“If you survive Colombia, could we…

… could we have our next winter holiday on a cruise ship in the Pacific”, asked my husband when he saw me packing for my month-long trip to Colombia.

“Yes, of course”, adding jokingly, “maybe you better take a cancellation insurance to get the money back in case I don’t survive Colombia.”

Now after two weeks in Colombia and after having spent time in three big cities: Bogota (8 million inhabitants), Medellin (2.5 million) and Cartagena (1 million), I tend to believe that at least these cities are equally safe for travellers as any other where I have travelled or lived in my life.

In fact the only city where I have been attacked ever was in my hometown Lahti in the 70s. I was returning with my sister from a 3-week hitchhiking trip in Poland and we took a shortcut to the bus stop through a tiny park late in the evening. There was a group of men who took hold of our backpacks and tried to get them off our back.

“What are you doing?” I shouted scared, and tried to hit the man who was after my sister’s pack.

Suddenly all men stopped a second, and one said: “They are Finnish”. We used the surprise moment to run away to the bus stop where luckily there were other people.

Of course there are bad people almost everywhere, and it is difficult to know what places to avoid when you are new in a city. Therefore I check on the Internet what various embassies say about safety in Colombia.

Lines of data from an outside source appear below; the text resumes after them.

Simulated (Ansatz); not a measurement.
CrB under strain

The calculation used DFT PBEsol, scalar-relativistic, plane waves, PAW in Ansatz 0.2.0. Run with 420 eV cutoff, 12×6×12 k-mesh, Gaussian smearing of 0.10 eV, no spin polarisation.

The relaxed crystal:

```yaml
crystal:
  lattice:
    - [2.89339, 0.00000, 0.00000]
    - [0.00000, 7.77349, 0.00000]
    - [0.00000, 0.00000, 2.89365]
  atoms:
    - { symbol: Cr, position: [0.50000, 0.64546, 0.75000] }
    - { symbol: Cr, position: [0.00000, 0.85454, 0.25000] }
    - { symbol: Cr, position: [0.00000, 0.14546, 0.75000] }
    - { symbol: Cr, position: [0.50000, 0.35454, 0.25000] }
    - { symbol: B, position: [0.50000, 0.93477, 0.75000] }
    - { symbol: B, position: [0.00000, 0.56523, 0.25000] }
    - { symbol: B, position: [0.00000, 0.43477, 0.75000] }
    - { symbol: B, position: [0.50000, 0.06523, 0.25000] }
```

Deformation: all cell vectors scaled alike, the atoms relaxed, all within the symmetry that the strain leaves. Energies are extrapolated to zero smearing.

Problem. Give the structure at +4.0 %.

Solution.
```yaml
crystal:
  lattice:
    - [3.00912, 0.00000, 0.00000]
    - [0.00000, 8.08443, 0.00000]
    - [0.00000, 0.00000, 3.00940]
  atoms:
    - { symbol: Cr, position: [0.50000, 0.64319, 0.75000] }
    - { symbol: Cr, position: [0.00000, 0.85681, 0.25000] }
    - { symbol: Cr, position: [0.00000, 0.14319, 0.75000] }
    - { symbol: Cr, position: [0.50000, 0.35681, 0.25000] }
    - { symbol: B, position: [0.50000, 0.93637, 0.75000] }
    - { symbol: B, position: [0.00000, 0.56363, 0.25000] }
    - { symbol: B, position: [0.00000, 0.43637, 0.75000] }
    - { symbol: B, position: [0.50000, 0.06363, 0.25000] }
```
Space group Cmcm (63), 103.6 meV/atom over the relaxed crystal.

Generally the embassies warn about visiting certain regions where there are guerrillas, drug traffickers and any kind of illegal activities happening. The US embassy also advises only to take planes between cities because of the risk of kidnappings and accidents. One American affiliated with the US embassy in Bogota told me they are not allowed to use local taxis, and instead use Uber – which is illegal in Colombia. Therefore the Uber drivers want you to sit on the front seat.

So far I have flown between big cities and only taken one regional bus to a minor city, Guatape. It was a well-maintained, well-trafficked road where drivers seemed to think traffic signs and speed limits are only recommendations. On the way we only saw one accident involving two motorcyclists.

 I have used Uber a couple of times in Colombia and found out that it is more expensive than local taxis. The first Uber driver delivered me to the wrong hotel in the old town of Cartagena resulting in me having to walk half an hour with my carry-on luggage to the right hotel. Probably the driver did not look at his GPS and I was not alert enough to use the GPS on my phone. Anyhow, the place he delivered me to was a party hostel with a similar name as my hotel.

On the occasions when I took local yellow taxis, the drivers have also had difficulties finding the right address. In Bogota one taxi driver frightened me when after a 20-minute ride he suddenly locked all the car doors.

“Why did you do that?” I asked.

“Es un sector peligroso”, he responded meaning it was a dangerous part of the city.

Looking out of the car window, I could see a couple of transvestites ‘spankulating’ on the street as well as some pumped up female prostitutes. It looked strange because it was before 10 o’clock in the morning. However that driver delivered me safely to the Gold museum in the Center. That must have been the taxi where I lost my MasterCard, because I was fumbling after cash and my hands were shaking a bit.

Both in Bogota and Medellin I prefer to use public transportation. It’s a common mode of cheap transportation, and gives me some degree of control. The combination of metros and buses is especially great in Medellin. Some travellers don’t take buses and metros because these are normally packed, but I feel safe because people are extremely helpful. Whenever I feel lost, and ask for directions, I get help.

Transmilenio_por_la_Caracas,_Bogotá

Photo: Felipe Restrepo Acosta

Yesterday I had carefully planned in advance a trip to the main arts museum in Medellin. I had even written instructions on a piece of paper, because during the last few days my GPS has at critical moments delivered the message: “no signal found”.  After following my instructions, walking 20 minutes, taking a bus, then a metro I arrived to a station from where I was to walk 10 minutes to the museum. However, I did not know which exit to take from the station and asked a couple of young girls. They did not know but one of them went to the ticket office to ask. She came back and told the ticket office person did not know the area.

Then a middle-aged woman who had been standing close by joined us and said I should take one metro, change to another and then walk five minutes.

“That does not make sense”, I said in bad Spanish, pointing at my GPS, which showed a short stipulated way to the museum.

The woman looked at the GPS and said briefly “Es un sector peligroso”. She said determined I should follow her. We took a metro to the next station, where she showed me the next metro I should take. And after 10 minutes I arrived safely at the museum.

GPS is usually a fantastic tool that I use a lot to find my way, but it has its limitations. It does not know where it is safe to walk or travel. Only local people do. Therefore making contact with ordinary people who live their everyday lives in places you are visiting is the best way of staying safe.